Every year, scores of tornadoes roam the United States. Probably the better part of them have minimal to no human impact, but there are always a fair number that inflict damage, injury, and even death. Some hit a farm or two; others sweep through communities, tearing up homes. No matter how you cut it, they’re bad news, and the people affected by them will never forget the experience.
Once in a great while, though, a tornado comes along whose ferocity and the toll it inflicts on communities set it apart into the upper echelon–that rare one percent which comprise the absolute worst of the worst. There is a uniquely horrifying, haunting, and almost mythical quality about such extreme storms. The great grand-daddy of them all is, of course, the Great Tri-State Tornado of 1925. But there are others, usually known by the town they destroyed. Woodward, Oklahoma. Xenia, Ohio. Topeka, Kansas. Dunlap, Indiana. Moore, Oklahoma. Greensburg, Kansas. Plainfield, Illinois. Wichita Falls, Texas. Saint Louis, Missouri. Flint, Michigan. Worcester, Massachusetts. The list continues.
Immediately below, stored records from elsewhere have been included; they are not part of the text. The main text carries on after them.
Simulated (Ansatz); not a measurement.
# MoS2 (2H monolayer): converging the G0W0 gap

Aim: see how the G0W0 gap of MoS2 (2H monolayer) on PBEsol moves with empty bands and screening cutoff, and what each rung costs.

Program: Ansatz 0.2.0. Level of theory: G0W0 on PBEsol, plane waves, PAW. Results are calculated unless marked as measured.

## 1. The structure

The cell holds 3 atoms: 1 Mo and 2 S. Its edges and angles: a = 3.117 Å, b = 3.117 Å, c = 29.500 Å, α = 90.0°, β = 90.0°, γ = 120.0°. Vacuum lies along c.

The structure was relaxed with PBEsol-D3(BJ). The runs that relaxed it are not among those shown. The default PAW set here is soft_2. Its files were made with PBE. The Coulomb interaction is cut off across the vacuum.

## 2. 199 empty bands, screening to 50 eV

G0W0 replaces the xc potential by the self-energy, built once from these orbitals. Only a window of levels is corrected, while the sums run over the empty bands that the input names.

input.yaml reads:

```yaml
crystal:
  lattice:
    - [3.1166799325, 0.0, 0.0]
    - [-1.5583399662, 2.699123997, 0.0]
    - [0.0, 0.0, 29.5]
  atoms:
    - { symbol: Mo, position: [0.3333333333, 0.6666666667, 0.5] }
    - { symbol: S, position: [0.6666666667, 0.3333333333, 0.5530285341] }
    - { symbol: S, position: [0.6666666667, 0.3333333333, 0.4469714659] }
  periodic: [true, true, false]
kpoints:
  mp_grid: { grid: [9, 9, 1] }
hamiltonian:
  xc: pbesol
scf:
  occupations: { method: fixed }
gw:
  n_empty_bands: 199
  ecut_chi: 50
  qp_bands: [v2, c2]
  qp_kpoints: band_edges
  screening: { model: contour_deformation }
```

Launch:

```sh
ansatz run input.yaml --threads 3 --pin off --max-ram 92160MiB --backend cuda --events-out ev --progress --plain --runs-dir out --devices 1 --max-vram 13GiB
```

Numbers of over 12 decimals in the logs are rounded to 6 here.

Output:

Many of these monsters, such as the Tri-State and Woodward tornadoes, have no photographic record of the actual storm. Lots of damage photos, but nothing that shows the actual funnel. Others, dating at least back into the early 1950s with the Worcester tornado, were captured on camera.
Many of these storms were a part of larger outbreaks, including such notorious, massive events as the 1974 Super Outbreak, the 1965 Palm Sunday Outbreak, and the 1999 Central Oklahoma Outbreak. Others, such as the Flint-Beecher tornado, occurred as the worst of a relative handful of tornadoes.
Regardless of its unique circumstances, each storm stands apart in terms of property damage, intensity, and either loss of life or, in some cases, a surprisingly low mortality rate given the circumstances. Most notably, the supercell that spawned the 1.7-mile-wide 2007 Greensburg, Kansas, tornado may have also generated the largest tornado ever recorded. Over four miles wide at cloud base, the radar-detected circulation may forever remain a subject of speculation as to whether its tornado-force winds actually reached the ground, but it seems reasonable to think that they could have.
I’ve had the good fortune to chase the historical Six State Supercell, and the exhilarating but disturbing experience of locking onto the tornado following the EF-5 that wiped out a third of Parkersburg, Iowa. But a truly historical tornado, in the league of Greensburg or Moore? Not yet. Hopefully never. I don”t want to witness that kind of carnage. It”s bound to happen from time to time. Thank goodness, such occurrences are uncommon. The part of me that is fascinated with tornadoes would like to score such a coup. But another part of me which recognizes what that implies hopes I never get the chance to see something so awful. I have friends whose lives were terribly impacted by just such an event. I can’t imagine going through something like that, or witnessing it in progress. Metaphorically, it’s one thing to film lions in the wild; it”s another to watch one maul a fellow human being.
Great story but just for the record the Greensburg tornado was 1.7 miles wide…
Good catch, Craig. Thanks! Not sure what I was thinking when I entered that figure. I’ve made the correction.